The newlib memory copy functions are optimised for the host hardware as best they can be. You might squeeze a bit more, but they are well tried and tested.
Simon
Comments made in any post are personal opinion, and are in no-way representative of any commercial entity unless specifically stated as such. ---- http://codebench.co.uk
If you're copying within RAM, then the exec.library's mem copy function should already be optimal for whatever machine you're on. Consequently, memcpy() should be too.
If you're transferring to/from VRAM, then WritePixelArray()/ReadPixelArray() are the best option (will even use DMA on platforms where DMA routines are available).
If you really want to embed it in your code, then things get complicated. On altivec machines, using altivec is best (in a cache-aligned manner), using doubles is optimal on most others, except for the e500 core (Tabor/A1222), which has a non-standard FPU. Then there are cache instructions that can help boost performance, but which one you should use depends on which CPU (e.g., dcbz on 32-bit CPUs, and dcbzl on 64-bit CPUs).
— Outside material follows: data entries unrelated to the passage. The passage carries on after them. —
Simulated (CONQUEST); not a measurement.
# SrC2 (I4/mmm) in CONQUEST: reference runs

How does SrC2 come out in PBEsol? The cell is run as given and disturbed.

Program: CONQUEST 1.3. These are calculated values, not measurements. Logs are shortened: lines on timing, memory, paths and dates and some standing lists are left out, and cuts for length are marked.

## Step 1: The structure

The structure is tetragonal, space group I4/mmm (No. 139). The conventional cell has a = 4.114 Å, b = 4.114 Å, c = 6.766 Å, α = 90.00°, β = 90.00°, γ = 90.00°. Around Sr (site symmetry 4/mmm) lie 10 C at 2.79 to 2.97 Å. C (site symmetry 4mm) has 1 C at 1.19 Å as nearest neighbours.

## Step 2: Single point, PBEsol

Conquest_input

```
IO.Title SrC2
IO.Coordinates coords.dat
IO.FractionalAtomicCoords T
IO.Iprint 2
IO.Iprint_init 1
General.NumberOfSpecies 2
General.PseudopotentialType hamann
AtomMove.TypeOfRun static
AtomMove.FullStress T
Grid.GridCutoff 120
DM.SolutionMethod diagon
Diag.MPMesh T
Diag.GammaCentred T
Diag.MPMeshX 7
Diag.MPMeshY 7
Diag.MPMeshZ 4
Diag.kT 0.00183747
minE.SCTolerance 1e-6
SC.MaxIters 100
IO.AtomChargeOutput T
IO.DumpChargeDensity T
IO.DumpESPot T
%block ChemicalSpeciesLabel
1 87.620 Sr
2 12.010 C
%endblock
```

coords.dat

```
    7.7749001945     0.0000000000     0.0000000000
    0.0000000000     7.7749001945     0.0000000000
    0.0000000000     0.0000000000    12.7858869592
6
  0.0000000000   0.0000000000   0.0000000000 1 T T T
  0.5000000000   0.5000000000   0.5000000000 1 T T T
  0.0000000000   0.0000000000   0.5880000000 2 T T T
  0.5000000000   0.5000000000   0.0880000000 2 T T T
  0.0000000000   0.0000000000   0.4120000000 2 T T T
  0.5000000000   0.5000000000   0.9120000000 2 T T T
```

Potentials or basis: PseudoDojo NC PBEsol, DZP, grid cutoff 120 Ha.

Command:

> 64bit memcpy using doubles > The newlib memory copy functions Will try both and test time
Do you know what is the theorical "write to VRAM" speed ?
> WritePixelArray [...] will even use DMA Interesting Can we imagine it can serve to copy ANY memory area from RAM to a location in VRAM if this destination pointer is encapsulated in a RastPort/bitmap with same pixel format ?
Did you notice low performance on memcpy or CopyMem? Does it concern a specific board? If so, which one?
In the past, I realized benchmarks on memory operations and functions written by hand are rarely optimal (or better on some models but worst on some others).
Do you know what is the theorical "write to VRAM" speed ?
GfxBench2D will give you that speed for multiple methods (incl. WritePixelArray()).
Quote:
Can we imagine it can serve to copy ANY memory area from RAM to a location in VRAM if this destination pointer is encapsulated in a RastPort/bitmap with same pixel format ?
Not sure exactly what you're asking. WritePixelArray() writes to a rastport. If both the source and destination are bitmaps, then use BltBitMap(). You should make the one in RAM "userprivate," with the same bytes-per-row as the one in VRAM. See CompositeYUVBlitStream example here.
@corto My concern was to write to a VBO in GPU VRAM the more efficient way >Did you notice low performance Not especially : I was just hoping it exists "the more efficient memcpy in ppc asm" so I can exclude that part of my program as cause for eventual slowlyness
In fact Clib/memcpy do that so I got my answer
@Hans I was meaning something like that Src is in RAM Dst is a VBO in GPU VRAM If i set up a (fake) rastport/bitmap that point to Dst then can WritePixelArray copy the data with DMA ? I mean if pixel formats are same in Src and Dst(array=RGBA,bitmap=RGBA) WritePixelArray should copy transparently with no changes to data, no ?
I was meaning something like that Src is in RAM Dst is a VBO in GPU VRAM If i set up a (fake) rastport/bitmap that point to Dst then can WritePixelArray copy the data with DMA ?
I doubt it, because you're actually copying to a shadow buffer in RAM. The driver then converts between big and little endian while copying the data into VRAM.
I'm not sure WritePixelArray() would use DMA for RAM=>RAM copies. Added to that, it's a pretty nasty hack that'll stop working the moment the graphics library's bitmap structure changes. Best treat the bitmap internals like a black box...
Using memcpy() should be fine. Theoretically that could be DMA accelerated too, but I'm not sure if that's done on any of our platforms.
Quote:
I mean if pixel formats are same in Src and Dst(array=RGBA,bitmap=RGBA) WritePixelArray should copy transparently with no changes to data, no ?
Yes, WritePixelArray() does a direct byte-for-byte copy when the formats match.
@thellier Using asm is not always (and even rarely) the solution. Before focusing no optimization, that's better to measure performance and then identify problems.
Using memcpy() should be fine. Theoretically that could be DMA accelerated too, but I'm not sure if that's done on any of our platforms.
Both CopyMem() and CopyMemQuick() use DMA on Sam440 and Sam460 for larger memory copies, and since memcpy() is just wrapper for CopyMem() it does so too.